Ravishing rainbows: the science behind the sight
Mother Nature provided a spectacular start to the workweek across Michiana on Monday in the form of vibrant rainbows.
A great pic of a double rainbow over our training tower this morning courtesy of Firefighter Melissa Brownfield. Happy Monday! pic.twitter.com/N8Qiqyd0EC— SBFD (@SouthBendFire) April 12, 2021
We here at ABC57 News almost couldn't keep up with the inflow of beautiful weather photos!
However, have you ever wondered about the science behind the beautiful, and sometimes elusive, sight?
Catching a glimpse of a rainbow is all about being in the right place at the right time. They aren't ever in a particular place, and they aren't really a "thing," either. They are an optical occurrence when light refracts through water droplets that you can see when you're in-between the sun and the exiting rain showers.

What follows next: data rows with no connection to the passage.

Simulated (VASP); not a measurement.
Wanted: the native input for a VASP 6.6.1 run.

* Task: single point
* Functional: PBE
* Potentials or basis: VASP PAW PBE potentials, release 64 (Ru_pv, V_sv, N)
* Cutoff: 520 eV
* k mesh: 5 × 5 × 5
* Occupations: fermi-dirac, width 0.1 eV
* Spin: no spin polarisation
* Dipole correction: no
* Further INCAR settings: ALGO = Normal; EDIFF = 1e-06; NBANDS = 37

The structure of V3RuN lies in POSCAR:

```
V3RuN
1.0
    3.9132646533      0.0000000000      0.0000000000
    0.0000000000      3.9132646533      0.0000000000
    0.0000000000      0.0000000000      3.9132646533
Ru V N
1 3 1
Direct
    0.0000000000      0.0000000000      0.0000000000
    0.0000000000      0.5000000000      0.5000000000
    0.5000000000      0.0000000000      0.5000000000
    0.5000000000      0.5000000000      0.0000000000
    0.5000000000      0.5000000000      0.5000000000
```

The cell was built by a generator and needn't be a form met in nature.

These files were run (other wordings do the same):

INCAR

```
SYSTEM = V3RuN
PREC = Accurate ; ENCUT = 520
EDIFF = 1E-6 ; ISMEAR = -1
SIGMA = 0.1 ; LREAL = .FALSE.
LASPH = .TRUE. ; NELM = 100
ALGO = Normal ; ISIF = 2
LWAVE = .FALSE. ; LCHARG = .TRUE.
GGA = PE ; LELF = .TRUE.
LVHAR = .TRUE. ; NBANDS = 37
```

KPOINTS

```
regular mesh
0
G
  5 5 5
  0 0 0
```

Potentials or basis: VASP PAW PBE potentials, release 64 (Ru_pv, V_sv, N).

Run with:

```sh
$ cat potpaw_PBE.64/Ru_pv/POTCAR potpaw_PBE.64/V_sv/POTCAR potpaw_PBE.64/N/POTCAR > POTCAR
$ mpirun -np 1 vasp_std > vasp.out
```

Let's break this down further.
Water is more dense than dry air. So, when light travels through water, it slows down and bends (refracts) as it passes through. It then reflects off of the droplet, separates into component wavelengths (individual colors), and bounces back toward the observer. Light bends again as it exits the water droplet and speeds up as it hits the dry air, and a rainbow is formed!
Some across Michiana did not only see one rainbow, but a delightful double-feature.
Snagging a picture of a double rainbow is an even harder task. While the science behind it is always taking place, conditions have to be absolutely perfect to see it.
The second bow is always fainter than the primary one because it is a "re-reflection" off of the initial water droplet. It also appears above the primary bow in the sky because it reflects at a higher angle (50 degrees versus 42 degrees).
And since the second bow is a reflection of a reflection, the colors are reversed compared to the first bow, with violet being the left-most color.
With no major chances for rain anytime soon, this may be the last taste of rainbows across Michiana skies for quite a while!